As I sit and drink my morning coffee, I stare out the window at the blue birdhouse he and Tyrus made together. It hangs there on the little tree in front of our house. We actually live in the house he helped to raise Ian in. When Ian was a boy, they played catch everyday across the street at the park. Everywhere I look- I’m reminded-the cabinets he built for our kitchen, the storage he built and helped install over our washer and dryer, the Lego table filled with books in Tyrus’ room, the wooden airplane he made that Boog constantly chews on, the traxxas truck he repaired so many times for Tyrus. Our little home has been shaped by him and reminds us every moment. I see him in Ian-the way he walks, his hands, his sense of humor, crazy quick wit and so much more.
He was at almost every game Tyrus has ever had, from TBall to competitive traveling ball, basketball, flag football, you name it. Just the other day, Tyrus’ new glove arrived, he had been almost as excited about it as Ian and Tyrus. I wish he could have seen it.
Man, the what if’s and should haves are all that run through my mind. I want turn back the clock and see him so much more. I wish he and Tyrus would have gotten to play catch one more time. I wish Cy would have gotten to spend as much time with him as Tyrus did. He hadn’t even gone fishing with him yet. I can’t go on because it’s too hard to even type out. It’s just not fair. I should have taken more pictures of him with Ian and the boys.
Throughout all of this I’ve had a really difficult time shaking the feeling of guilt. After all, he wasn’t MY dad. I don’t have a father of my own (I never have), and I think he sort of adopted that role in a way, at least in my mind. If you knew him, you know that he had a special way of making you feel like you belonged and were wanted. He was my friend and Ian’s best friend.
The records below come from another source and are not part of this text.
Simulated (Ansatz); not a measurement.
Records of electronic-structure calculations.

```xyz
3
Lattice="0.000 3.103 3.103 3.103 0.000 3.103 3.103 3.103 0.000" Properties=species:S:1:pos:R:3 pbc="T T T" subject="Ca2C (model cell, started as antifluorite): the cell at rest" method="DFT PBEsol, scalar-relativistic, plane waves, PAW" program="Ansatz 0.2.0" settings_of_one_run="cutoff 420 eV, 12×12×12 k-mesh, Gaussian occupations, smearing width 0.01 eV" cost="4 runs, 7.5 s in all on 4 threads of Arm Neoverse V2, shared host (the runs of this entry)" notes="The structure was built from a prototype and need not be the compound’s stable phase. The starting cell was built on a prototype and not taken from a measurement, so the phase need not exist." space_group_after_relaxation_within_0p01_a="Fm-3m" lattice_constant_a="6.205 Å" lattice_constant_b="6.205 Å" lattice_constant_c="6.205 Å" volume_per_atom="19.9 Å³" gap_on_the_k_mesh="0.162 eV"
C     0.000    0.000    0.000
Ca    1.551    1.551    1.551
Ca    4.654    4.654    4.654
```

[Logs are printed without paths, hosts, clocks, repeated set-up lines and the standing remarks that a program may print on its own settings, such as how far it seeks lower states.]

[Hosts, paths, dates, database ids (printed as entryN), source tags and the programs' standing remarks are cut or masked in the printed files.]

I’ve wanted to be a good support for Ian but I’ve found myself a complete mess myself. I think that’s where the guilty feeling comes from.
I’ve heard there are specific stages of grief that you go through when someone you love dies. I’m gonna call bullshit, considering I bounce from anger to disbelief to pit of your stomach sadness all on a daily basis. I’ve even had times where I’ve forgotten for a split second and pulled out my phone to text him or send him a picture of the boys.
He was Grandpa Terry, Poopaw and Dad and we just miss him so much.
I know that no one can live forever, but, if anyone could, it should have been him.